Today they left the table saying they refuse to meet with us unless we give up our right to bargain over financial conditions.

Much of their public claims at progress and good faith offers are false. They are tied to contract re-openers, meaning bargaining can open up all over again before the contract expires. We believe a contract is a contract, and the community needs the stability of a set contract.

FINANCIALS

We can understand why the school board's various legal counselors are motivated to extend the bargaining crisis. They benefit. The school board has paid $67,213 to one law office for fees related to negotiating with Reynolds Education Association. That was up to December 22, 2011. It's now five months later with even more costs incurred.

It's hard to deal with the school board numbers that constantly change even during the day. It's easy to find school board proposals and newsletters that have conflicting numbers within the same document. We plan to post more information about financial factors in the next day or two.

WORKING CONDITIONS

Among the working conditions we need to discuss with the school board:

Student & staff safety
When it comes to special education or special needs students with behavioral, criminal history, or safety issues the school board proposes a strange "need to know" condition on which staff members are alerted to the student's condition. Many of these students need to be within staff line-of-sight at all times. Who will be on this vague "need to know" list? The classroom teacher? Educators on lunch duty? Recess duty? Bus duty? For student and staff safety, we need broader language as other districts have.

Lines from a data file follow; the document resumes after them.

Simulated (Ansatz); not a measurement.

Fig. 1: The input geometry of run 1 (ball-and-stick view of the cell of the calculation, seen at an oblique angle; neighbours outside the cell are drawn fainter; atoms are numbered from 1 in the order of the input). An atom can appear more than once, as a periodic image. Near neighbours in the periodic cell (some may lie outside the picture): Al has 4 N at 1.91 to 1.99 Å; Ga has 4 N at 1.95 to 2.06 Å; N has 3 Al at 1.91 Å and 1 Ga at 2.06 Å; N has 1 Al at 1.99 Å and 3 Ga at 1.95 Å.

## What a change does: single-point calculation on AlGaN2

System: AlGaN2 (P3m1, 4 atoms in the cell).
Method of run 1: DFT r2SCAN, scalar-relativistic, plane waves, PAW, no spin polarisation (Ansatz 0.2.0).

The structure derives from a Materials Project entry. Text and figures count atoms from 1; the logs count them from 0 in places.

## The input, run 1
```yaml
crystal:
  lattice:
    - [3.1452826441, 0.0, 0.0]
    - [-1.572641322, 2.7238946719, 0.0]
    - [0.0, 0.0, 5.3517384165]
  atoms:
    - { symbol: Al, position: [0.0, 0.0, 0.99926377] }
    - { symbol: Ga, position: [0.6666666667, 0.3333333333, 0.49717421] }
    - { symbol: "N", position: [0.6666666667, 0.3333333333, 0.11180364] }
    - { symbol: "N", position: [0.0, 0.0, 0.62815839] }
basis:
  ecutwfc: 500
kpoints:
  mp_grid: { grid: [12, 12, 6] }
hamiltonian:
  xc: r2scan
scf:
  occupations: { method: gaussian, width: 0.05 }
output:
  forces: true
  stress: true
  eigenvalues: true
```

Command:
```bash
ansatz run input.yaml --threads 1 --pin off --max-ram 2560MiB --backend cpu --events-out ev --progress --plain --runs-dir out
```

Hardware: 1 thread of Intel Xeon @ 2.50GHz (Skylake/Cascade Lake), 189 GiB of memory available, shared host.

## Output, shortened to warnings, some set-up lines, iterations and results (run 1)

Accommodating real-world parent and student schedules
Reynolds is a diverse community and our parents work long and varying schedules. Our teachers want to be available to meet when the parents can so that we have meaningful parent teacher conferences. The school board refuses to acknowledge this need and has not proposed any flexibility around parent teacher conferences.

Teaching materials
The school board continues to ignore our proposals about the need to provide adequate teaching materials for district programs. Teachers already, on average, spend hundreds of dollars out of our own pockets to keep our classrooms running. We simply want the school board to only hold us accountable for programs which the district provides the required materials and training for so we can deliver quality instruction without spending even more out of pocket.

School board members and their legal consultants need to better understand actual school conditions to engage in pragmatic discussions and solutions. We also need them to come to the bargaining table, and be serious about staying, so we can get a fair contract for our community.